All the Light We Cannot See
This weekend I finished reading one of the most beautiful stories I have ever read. All the Light We Cannot See by Anthony Doerr won the Pulitzer Prize for fiction in 2015, and one need only read a chapter or two to appreciate why.
It tells the story of two youths in vastly different circumstances whose lives are forced to turn down unimaginable new paths during the years of the second world war. Marie-Laure is a blind French girl who flees with her father from Paris to Saint-Malo on the coast after their country is invaded, carrying with them a powerful and dangerous secret. Werner is a brilliant, self-trained radio technician whose natural curiosity and ambition let him escape the German mines he was fated to live and die in, but at what cost? The two paths wind unknowingly together until they collide in one of the most gripping, heart-wrenching and utterly beautiful pieces of fiction I have ever enjoyed.
It's the kind of story an aspiring writer can only dream of penning. The kind of story that you stay up late for, find moments in your day for, and miss once it comes to its end. It's the kind of writing that makes your heart sing and tears come to your eyes as they whizz back and forth across the pages, devouring the story they tell. It's storytelling that blows a door open than many only ever to lightly knock on. But how better to tell you than to show you? Below are just some of the countless beautiful lines readers are blessed with as they consume this story. If this doesn't convince you to add this one to your 'must-read' list, bumping it right to the top, then I can only say I am sorry that this is one joy you will miss out on. (Read it. Just read it.)
"The brain is locked in total darkness, of course, children. It floats in a clear liquid inside the skull, never in the light. And yet the world it constructs in the mind is full of light. It brims with colour and movement. So how, children, does the brain, which lives without even a spark of light, build for us a world full of light?"
"His voice is low and soft, a piece of silk you might keep in your draw and pull out only on special occasions, just to feel it between your fingers."
"Don't you want to be alive before you die?"

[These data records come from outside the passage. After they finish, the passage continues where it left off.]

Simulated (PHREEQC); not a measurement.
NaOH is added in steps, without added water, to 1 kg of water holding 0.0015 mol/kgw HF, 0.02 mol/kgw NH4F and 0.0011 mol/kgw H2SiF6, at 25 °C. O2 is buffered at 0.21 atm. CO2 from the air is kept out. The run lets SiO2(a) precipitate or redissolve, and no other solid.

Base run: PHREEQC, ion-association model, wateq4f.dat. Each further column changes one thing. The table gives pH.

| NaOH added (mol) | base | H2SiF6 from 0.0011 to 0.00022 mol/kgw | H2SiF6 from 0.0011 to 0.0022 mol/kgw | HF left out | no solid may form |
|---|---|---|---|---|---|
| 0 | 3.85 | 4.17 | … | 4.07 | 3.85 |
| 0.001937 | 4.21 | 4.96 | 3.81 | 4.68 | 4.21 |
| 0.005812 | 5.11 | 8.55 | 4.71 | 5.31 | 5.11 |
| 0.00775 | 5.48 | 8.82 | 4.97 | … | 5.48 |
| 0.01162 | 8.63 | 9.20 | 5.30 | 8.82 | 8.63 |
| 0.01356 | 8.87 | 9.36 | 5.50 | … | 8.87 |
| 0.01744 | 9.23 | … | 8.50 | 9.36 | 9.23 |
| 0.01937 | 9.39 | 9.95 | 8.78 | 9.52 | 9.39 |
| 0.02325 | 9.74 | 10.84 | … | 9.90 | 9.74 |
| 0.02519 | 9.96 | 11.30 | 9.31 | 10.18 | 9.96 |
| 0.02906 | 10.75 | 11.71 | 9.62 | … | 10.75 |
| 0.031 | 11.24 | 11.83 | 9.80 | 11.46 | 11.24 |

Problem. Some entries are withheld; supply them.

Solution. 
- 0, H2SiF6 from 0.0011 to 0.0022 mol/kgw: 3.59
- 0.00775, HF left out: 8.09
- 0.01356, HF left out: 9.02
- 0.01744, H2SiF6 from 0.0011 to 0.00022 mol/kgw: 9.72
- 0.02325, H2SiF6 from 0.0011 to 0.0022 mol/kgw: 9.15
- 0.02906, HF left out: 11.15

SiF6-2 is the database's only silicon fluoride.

"She thinks: they just say words, and what are words but sounds these men shape out of breath, weightless vapours they send into the air of the kitchen to dissipate and die?"
"To men like that, time was a surfeit, a barrel they watched slowly drain. When really, he thinks, it's a glowing puddle you carry in your hands; you should spend all your energy protecting it. Fighting for it. Working so hard not to spill one single drop."
"She loves to ask them about their lives, to wonder what adventures they've had, what lusts, what secret follies they carry in their hearts."